El Poema de las Danzas, or The Poem about the Dance, is the title under which the famous Carmen Suite Ballet was transferred onto the screen in Russia. Here is the story of how the ballet had actually come about (from Video Artists International):
Maya Plisetskaya always dreamed of dancing the role of Carmen and had approached Shostakovich for a score. He demurred out of respect for Bizet’s celebrated opera. It was eventually Plisetskaya’s husband Rodion Shchedrin who agreed to provide the music after seeing some of the initial rehearsals with his wife and the choreographer Alberto Alonso. His Carmen Suite Ballet, based on Bizet, was a perfect complement to Alonso’s choreography and, in its theatricality, a showcase for Plisetskaya’s considerable dramatic gifts. Plisetskaya’s Don Jose is the brilliant dramatic dancer, Nicolai Fadeyechev. Sergei Radchenko dances the role of the Bullfighter. The Carmen Suite Ballet, one of the darkest settings of Mérimée’s tragic story, deeply symbolic and overtly sensual, premiered at the Bolshoi Ballet on April 20, 1967.

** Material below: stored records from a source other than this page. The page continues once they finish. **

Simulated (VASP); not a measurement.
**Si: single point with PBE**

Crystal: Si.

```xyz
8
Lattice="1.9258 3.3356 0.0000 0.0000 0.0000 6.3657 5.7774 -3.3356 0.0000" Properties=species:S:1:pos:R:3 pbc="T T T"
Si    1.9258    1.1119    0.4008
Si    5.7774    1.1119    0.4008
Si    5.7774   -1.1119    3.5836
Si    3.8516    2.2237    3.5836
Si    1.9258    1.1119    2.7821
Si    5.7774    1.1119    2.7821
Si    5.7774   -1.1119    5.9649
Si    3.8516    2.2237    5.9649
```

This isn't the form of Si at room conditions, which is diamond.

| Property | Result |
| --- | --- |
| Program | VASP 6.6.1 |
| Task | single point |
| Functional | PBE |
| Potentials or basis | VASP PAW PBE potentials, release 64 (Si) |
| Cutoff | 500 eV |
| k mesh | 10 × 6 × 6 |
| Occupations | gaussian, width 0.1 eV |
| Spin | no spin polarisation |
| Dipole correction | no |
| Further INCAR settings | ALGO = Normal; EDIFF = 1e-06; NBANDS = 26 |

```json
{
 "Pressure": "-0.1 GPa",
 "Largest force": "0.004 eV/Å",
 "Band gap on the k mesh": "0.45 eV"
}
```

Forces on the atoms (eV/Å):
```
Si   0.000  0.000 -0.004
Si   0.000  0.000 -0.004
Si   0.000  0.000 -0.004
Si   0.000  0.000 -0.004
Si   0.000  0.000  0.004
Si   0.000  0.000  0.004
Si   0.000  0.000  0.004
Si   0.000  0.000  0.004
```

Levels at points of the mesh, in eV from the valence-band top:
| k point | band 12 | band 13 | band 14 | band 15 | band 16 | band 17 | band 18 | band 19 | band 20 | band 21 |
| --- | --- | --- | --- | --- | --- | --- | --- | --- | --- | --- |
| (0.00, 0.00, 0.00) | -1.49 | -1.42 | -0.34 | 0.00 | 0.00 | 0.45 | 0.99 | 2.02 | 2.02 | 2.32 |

The film was made in 1969 and, according to IMDb.com, released in Argentina in 1970.
I have always been somewhat hesitant when it comes to speaking about the members of my family, particularly their accomplishments. I want to tell about these, and I want the world to know that we are related for no other reason that I feel happy and proud of them, as the members of the kin should. Yet I cannot temper my feelings, I am truly HAPPY for them, and for some time I was wary that this may come across as boasting. And because I have had plans for my own accomplishments, the last thing I wanted to do was to be a vain name-dropper.
Nowadays enough accomplishments back me, so without further ado I can say that I have the honour to be the niece of the director who made El Poema de las Danzas. Vadim Derbenyov (this link will take you to his filmography in Russian; a slighly less complete list is at IMDb.com) is the nephew of my Grandma; I mentioned his father, a writer, previously. Vadim went on from being a cameraman to becoming a director who has left his mark on the Soviet cinema with adaptations of crime stories and the Western classics. A televised Carmen Suite, being based on a classical story by the French author, is one such example. Other examples include The Secret of Blackbirds (a version of A Pocket Full of Rye, an Agatha Christie story involving Ms. Marple), and The Woman in White by Wilkie Collins.
I realise now that Vadim Derbenyov is a kind of Russian Peter Sellars or Franco Zeffirelli, with the difference that he turned ballets, not operas, from stage to the screen. In addition to The Poem about the Dance, he also made Spartakus (a story about the Roman rebelious slave) and The Terrible Age (about the Russian tzar, Ivan the Terrible).
Now that I have come back to Moscow, such family connections feel so much more significant, while my interests and goals I pursue suddenly appear not so strange or coincidental… In any case, this is the beginning, and I am hoping to be able to introduce to you my large family fairly regularly.
And maybe I could it earlier, but to talk without showing anything is like bragging. Someone posted the entire El Poema de las Danzas on YouTube, which I include in this post. Our uncle told my mother that making the film wasn’t an easy job, not merely because of the difficulty of filming a ballet, but also because of Carmen herself. Plisetskaya was able to demonstrate her dramatic gift and outstanding dancing technique, but her aging meant that muscles occasionally went stiff, and filming then had to be stopped. Still, with El Poema de las Danzas we have a great example of bringing the ballet to screen, of using the light, as well as the camera movement, to articulate the dramatism of the story, the choreography, and the emotion of the music.